Ferrari Boyz is a collaborative studio album by American rappers Gucci Mane and Waka Flocka Flame. Originally scheduled for a June 21, 2011, release, it was delayed and later released on August 9. It features Rocko, 2 Chainz, 1017 Brick Squad labelmates Wooh da Kid, and Frenchie, and also Brick Squad Monopoly members Slim Dunkin (now deceased), Ice Burgundy, and YG Hootie. The album was mostly produced by label producer Southside, with additional production by 808 Mafia, Drumma Boy, Fatboi, Shawty Redd, and Schife. According to Waka Flocka, the album was completed in "1–2 weeks."

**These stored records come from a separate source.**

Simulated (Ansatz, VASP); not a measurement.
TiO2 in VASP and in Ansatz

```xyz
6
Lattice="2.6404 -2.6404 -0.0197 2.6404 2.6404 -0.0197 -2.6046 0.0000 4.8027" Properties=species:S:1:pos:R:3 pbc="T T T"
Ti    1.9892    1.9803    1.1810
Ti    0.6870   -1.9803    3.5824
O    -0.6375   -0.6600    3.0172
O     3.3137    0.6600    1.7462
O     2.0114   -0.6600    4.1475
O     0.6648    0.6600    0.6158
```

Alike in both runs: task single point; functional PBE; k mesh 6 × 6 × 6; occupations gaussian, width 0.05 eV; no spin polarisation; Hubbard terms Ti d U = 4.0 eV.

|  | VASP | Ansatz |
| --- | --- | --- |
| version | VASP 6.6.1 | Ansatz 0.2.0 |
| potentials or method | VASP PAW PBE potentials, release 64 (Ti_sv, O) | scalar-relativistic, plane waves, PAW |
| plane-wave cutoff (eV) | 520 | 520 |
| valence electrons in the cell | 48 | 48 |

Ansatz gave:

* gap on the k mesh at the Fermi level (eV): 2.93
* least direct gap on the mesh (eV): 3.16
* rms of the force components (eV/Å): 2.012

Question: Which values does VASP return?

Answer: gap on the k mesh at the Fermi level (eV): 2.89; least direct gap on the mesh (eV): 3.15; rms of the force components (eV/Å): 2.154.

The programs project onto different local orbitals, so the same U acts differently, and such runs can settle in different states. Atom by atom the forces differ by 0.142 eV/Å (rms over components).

The first single from the album is the Drumma Boy-produced "Ferrari Boyz." "She Be Puttin' On," featuring former labelmate Slim Dunkin, was released on iTunes as the second single on July 8, 2011. It was produced by 808 Mafia's Southside and Lex Luger. The music video for the song was released on August 9, 2011. The music video for the song "Pacman," produced by Southside, was released on August 10. There are also videos for two other Ferrari Boyz songs — "Suicide Homicide," featuring Wooh da Kid, and also produced by Southside, which premiered on August 2, 2011, and the Shawty Redd-produced "Stoned," released on April 11. In 2013, the song "Young Niggaz" was featured in the Harmony Korine movie Spring Breakers.
Ferrari Boyz received generally mixed reviews from music critics. At Metacritic, which assigns a normalized rating out of 100 to reviews from mainstream critics, the album received an average score of 57, based on 10 reviews, which indicates "mixed or average reviews". Evan Serpick of Rolling Stone awarded it 2 out of 5 stars and said not to "expect innovation from these titans of Southern rap. Instead, brace yourself for chanted celebrations of money, cars, cocaine, and Waka and Gucci themselves." He commented that "Gucci delivers mush-mouthed lines" and Waka fails to rise to the level of his 2010 debut. David Jeffries of Allmusic remarked that "hearing Gucci and Waka simultaneously do their name-dropping bits is a delicious kind of ridiculous that's not worth getting stern over" Carl Chery of XXL awarded it an L rating, commenting that the two were "lyrically challenged," with the album falling redundant at times, but on the whole it "features more studs than duds".